Washington’s military career begins

Washington also succeeded to Lawrence’s militia office. Governor Robert Dinwiddie first appointed him adjutant for the southern district of the colony’s militia, but soon conferred on him Lawrence’s adjutancy for the Northern Neck and Eastern Shore. And so it happened that in 1753 the governor sent 21-year-old George Washington to warn French troops stationed north of the forks of the Ohio River (modern Pittsburgh) that they were encroaching on territory claimed by Virginia. 

The French ignored the admonition, and the mission failed. Nonetheless, when Washington returned, Governor Dinwiddie instructed Williamsburg printer William Hunter to publish his official report as The Journal of Major George Washington, thus making the young officer well known at home and abroad.

In terms the years between 1753 onward are fairly well known as his resentment to the British Crown and events leading to the eventual War of Independance and onto become the first President of the United States of America.

Of course what is less well known is George Washington’s connection to Freemasonry. Some researchers have even tried to assert that Washington was not really a member or that he distanced himself. These assertions are usually based on a single correspondence between a leading Pastor and Washington after he is sworn in as President.  You can read Mr. Snyder’s letter in his own handwriting here.

George Washington’s responses to Mr. Snyder’s letters are here (scan almost unreadable).

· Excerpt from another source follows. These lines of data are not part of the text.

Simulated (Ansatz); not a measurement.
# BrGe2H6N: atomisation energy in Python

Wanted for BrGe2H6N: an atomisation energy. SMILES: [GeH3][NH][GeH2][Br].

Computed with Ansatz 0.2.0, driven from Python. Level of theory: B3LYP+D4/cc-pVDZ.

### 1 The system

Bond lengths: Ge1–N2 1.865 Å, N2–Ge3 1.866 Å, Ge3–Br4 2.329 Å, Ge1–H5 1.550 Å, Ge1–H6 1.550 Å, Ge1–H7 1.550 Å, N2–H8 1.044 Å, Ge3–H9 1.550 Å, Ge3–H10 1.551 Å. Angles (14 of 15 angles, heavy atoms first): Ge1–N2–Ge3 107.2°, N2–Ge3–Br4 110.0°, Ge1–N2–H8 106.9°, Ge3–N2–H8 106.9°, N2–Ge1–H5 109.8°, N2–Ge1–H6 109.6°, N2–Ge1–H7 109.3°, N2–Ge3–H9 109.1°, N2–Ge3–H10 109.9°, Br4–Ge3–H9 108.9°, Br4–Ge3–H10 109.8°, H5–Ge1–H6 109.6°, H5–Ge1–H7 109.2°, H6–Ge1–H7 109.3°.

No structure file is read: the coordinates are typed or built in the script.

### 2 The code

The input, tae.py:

To summarize Washington writes to thank Mr. Snyder for the book (Proofs of a Conspiracy…. by John Robison) and that he did not get the chance to read it, but he is satisfied that the ideals and aims of the “Illuminati” have not made it into Masonic Lodges in the US.

The funny part is that when Mr. Snyder wrote this letter to Washington warning him of the danger of the Illuminati, the danger was already past. The Bavarian Illuminati had been exposed and dismantled and jailed the year before Robison published his book. 

Some have even gone so far, based on the language of Washington’s letter referenced above that Washington did not approve or associate with Freemasons. Yet one cannot escape the reality that Washington laid both the Capitol and White House cornerstone’s in full Masonic regalia and participated in the ceremony. 

Throughout his life he was keenly aware of masonic principles and spoke often about them. In many letters and correspondence he often referred to God as the Great Architect of the Universe. During the War of Independence most of his closest advisors and field generals were Freemasons, about 75%. One notable among this group is Benedict Arnold. Of course we know the story and betrayal. In fact there is evidence that Arnold’s name was not only lined out of the book of members, that he was a member of, but almost scratched beyond recognition and the word traitor written in at some point after.

WB Chris Hodapp of Freemasons for Dummies did this interesting write up of Benedict Arnold’s final resting place a few years back.

Washington was of course elected Charter Master of a Lodge which subsequently changed their name to Alexandria-Washington Lodge № 22. Washington never presided over this Lodge while Master, the Sr. Warden served as Master pro tem. for the duration of Washington’s term.

If you’re ever in Washington DC or Alexandria right across the Potomac you can visit the George Washington Masonic Memorial. Tour and hours of operation can be found on their website here. 

One thing that was true about George Washington, from all sources that knew him personally,  was that he was a man of honor and integrity. He went to great lengths to always uphold civility and manners. He personified Masonic ideals and truths, truths that even today are needed and necessary.